Writing the Next Chapter



   81% of the population want to write a book in their lifetime, but the majority never find time. Four eighth graders have defied the status quo and are in the process of writing complete novels before they have even reached high school.

   The “Percy Jackson” series and writing are two things eighth grader Reeya Vashischta has always been interested in. She has decided to tackle her own 400 page book (tentatively titled “Torn”) involving a girl who discovers her real parents are actually Roman gods and sets out on a quest to find them.

   “I really like Rick Riordan because he has written so many books about Greek mythology and has also tied it into Roman mythology. I love the mix of the two because they go together so well,” Vshista said.

   Vashischta faced many obstacles throughout the process. Through writing five different versions of the same book, she has struggled with the main idea, grammar, characters, and more.

   “I have trouble with the characters because I have to make them so that you can connect with them in real life,” Vashischta said. “I really want my readers to connect with my characters, but that has
been a struggle.”

   She is finally revising her final draft and hopes to publish it by next year.

   Two years ago, eighth grader Sarah Feng successfully published her first book “Beneath” about a girl named Katherine who one day wakes up as a mermaid and travels into a mysterious new underwater world. In sixth grade, Feng was inspired to write this book after taking part in a production of “The Little Mermaid.” She has known that she is interested in writing from a very young age, so writing a book was a challenge she was eager to face.

   “In class, there is a prompt that you have to follow and get a grade on, so you have to try really hard. But writing a book is really fun, because it is like your own world,” Feng said.

   “Beneath” is available for purchase on Amazon and iBooks and has received a lot of positive feedback. One reviewer wrote how she “personally fell in love with this book” and Feng has “inspired [her] to be free and to be loyal to others in need.” Another reviewer remarks that “she managed to write a book that was complete and complex – and held my attention.”

   While Feng will not reveal any details, she is already engrossed in a new novel, so be on the lookout.

   “I was an editor on Sarah’s book; when I saw how good it was, I wanted to write one on my own.” eighth grader Carter Brady said.

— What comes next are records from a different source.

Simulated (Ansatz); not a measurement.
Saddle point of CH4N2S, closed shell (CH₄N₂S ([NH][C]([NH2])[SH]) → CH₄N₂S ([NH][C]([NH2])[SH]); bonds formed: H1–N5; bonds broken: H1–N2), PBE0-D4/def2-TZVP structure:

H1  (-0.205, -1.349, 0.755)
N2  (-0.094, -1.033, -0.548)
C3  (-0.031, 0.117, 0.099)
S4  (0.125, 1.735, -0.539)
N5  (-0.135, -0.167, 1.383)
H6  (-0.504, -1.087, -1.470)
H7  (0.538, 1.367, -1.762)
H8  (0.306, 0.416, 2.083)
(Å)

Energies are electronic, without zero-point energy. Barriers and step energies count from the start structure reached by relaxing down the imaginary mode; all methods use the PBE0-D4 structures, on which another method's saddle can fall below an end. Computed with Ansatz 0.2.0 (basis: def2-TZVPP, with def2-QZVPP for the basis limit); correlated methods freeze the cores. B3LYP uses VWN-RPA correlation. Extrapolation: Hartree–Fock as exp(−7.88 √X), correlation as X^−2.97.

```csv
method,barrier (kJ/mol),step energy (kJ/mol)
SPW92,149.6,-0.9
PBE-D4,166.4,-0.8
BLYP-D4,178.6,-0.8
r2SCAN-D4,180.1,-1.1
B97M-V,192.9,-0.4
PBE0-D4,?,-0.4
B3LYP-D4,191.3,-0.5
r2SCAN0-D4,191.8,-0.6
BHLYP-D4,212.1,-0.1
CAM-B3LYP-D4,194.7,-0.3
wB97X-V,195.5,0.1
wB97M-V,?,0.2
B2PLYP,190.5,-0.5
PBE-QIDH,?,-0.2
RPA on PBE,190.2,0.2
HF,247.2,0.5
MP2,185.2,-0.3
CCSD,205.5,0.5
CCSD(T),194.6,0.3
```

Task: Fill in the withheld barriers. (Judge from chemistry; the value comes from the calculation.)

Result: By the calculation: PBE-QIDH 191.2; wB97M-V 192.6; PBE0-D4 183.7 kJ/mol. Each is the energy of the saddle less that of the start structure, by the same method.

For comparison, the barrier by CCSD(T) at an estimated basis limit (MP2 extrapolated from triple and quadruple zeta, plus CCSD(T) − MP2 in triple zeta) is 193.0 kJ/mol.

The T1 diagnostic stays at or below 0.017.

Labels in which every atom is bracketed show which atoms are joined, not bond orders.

   While Brady is not as inspired to write about mermaids like Feng, he is fascinated by apocalyptic times like in his favorite book, “Redwall.” His book deals with teenagers trying to rescue their missing friend from a dangerous world where robots are taking over.

   Brady is still in the beginning phases of writing and is just now realizing what it takes to become an author. He already scrapped a different fantasy novel after experiencing writer’s block, but he is optimistic about finishing this book as soon as he can.

   Brady’s twin, eighth grader Reilly Brady, is also taking on, not one, but two books. “Lost” is about a boy who leaves his house and needs to find a new family, and “Modern Mythology” involves Greek mythology.

   In her writing, Reilly Brady imitates the style of one of the seventh grade literature readings called “The House on Mango Street” by Sandra Cisneros. She plans to break up one of her books into little vignettes much like Cisneros.

   Unlike the other eighth graders, Reilly Brady does not struggle with writer’s block but is instead challenged by getting all of her ideas onto paper.

   “Getting all the details down and explaining everything is hard because they are in my head but sometimes I can’t get them into words,” Reilly Brady said.

   Reilly Brady enjoys being able to use her imagination when writing a book instead of having to follow guidelines like in class.